Folliation and non-vanishing vector field.
Solution 1:
I assume that your manifold and foliation are smooth and foliation is of codimension 1, otherwise see Jack Lee'a comment. Then pick a Riemannian metric on $X$ and at each point $x\in M$ take unit vector $u_x$ orthogonal to the leaf $F_x$ through $x$: There are two choices, but since your foliation is transversally orientable, you can make a consistent choice of $u_x$. Then $u$ is a nonvanishing vector field on $X$.
In fact, orientability is irrelevant: Clearly, it suffices to consider the case when $X$ is connected. Then you can pass to a 2-fold cover $\tilde{X}\to X$ so that the foliation ${\mathcal F}$ on $X$ lifts to a transversally oriented foliation on $\tilde{X}$. See Proposition 3.5.1 of
A. Candel, L. Conlon, "Foliations, I", Springer Verlag, 1999.
You should read this book (and, maybe, its sequel, "Foliations, II") if you want to learn more about foliations.

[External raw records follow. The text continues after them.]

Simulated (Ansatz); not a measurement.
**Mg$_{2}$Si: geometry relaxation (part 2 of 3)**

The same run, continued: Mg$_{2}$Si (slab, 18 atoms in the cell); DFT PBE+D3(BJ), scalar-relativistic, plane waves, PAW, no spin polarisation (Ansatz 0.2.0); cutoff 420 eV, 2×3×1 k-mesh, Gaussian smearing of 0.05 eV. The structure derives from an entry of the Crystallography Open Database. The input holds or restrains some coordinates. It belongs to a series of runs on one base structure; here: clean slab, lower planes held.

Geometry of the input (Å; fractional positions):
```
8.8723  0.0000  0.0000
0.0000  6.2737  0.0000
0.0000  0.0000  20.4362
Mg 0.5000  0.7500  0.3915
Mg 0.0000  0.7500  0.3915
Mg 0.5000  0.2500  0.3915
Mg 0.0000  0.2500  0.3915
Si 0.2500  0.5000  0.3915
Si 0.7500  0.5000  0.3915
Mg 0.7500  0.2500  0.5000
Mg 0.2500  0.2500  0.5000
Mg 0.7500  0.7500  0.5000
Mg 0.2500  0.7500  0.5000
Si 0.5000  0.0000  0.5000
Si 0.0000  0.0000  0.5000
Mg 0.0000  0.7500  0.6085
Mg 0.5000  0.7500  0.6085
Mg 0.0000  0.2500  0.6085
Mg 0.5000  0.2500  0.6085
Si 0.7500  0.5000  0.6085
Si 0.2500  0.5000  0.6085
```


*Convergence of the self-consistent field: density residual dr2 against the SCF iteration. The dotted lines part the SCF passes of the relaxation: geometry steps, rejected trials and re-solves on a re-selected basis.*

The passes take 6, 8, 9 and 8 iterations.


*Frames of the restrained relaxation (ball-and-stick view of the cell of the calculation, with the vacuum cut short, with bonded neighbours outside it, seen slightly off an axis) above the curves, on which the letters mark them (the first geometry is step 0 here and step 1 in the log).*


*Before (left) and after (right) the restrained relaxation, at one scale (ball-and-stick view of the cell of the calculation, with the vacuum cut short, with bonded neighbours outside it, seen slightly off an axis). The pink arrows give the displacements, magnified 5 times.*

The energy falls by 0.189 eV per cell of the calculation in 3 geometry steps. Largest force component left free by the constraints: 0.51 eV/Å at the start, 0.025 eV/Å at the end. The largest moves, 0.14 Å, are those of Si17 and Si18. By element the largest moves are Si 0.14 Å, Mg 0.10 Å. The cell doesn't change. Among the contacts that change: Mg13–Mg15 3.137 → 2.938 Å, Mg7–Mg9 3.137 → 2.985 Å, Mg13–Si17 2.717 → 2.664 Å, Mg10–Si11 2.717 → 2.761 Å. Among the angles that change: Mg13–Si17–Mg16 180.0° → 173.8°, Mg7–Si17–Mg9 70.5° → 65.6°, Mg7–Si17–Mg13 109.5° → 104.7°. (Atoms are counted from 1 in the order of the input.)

Then $\chi(\tilde{X})=0$. Thus, $\chi(X)=0$ too. Now, recall that a smooth compact connected manifold admits a nonvanishing vector field if and only if it has zero Euler characteristic. Thus, $X$ itself also admits a nonvanishing vector field.
Incidentally, Bill Thurston proved in 1976 (Annals of Mathematics) that the converse is also true: Zero Euler characteristic for a compact connected manifold implies existence of a smooth codimension 1 foliation. This converse is much harder.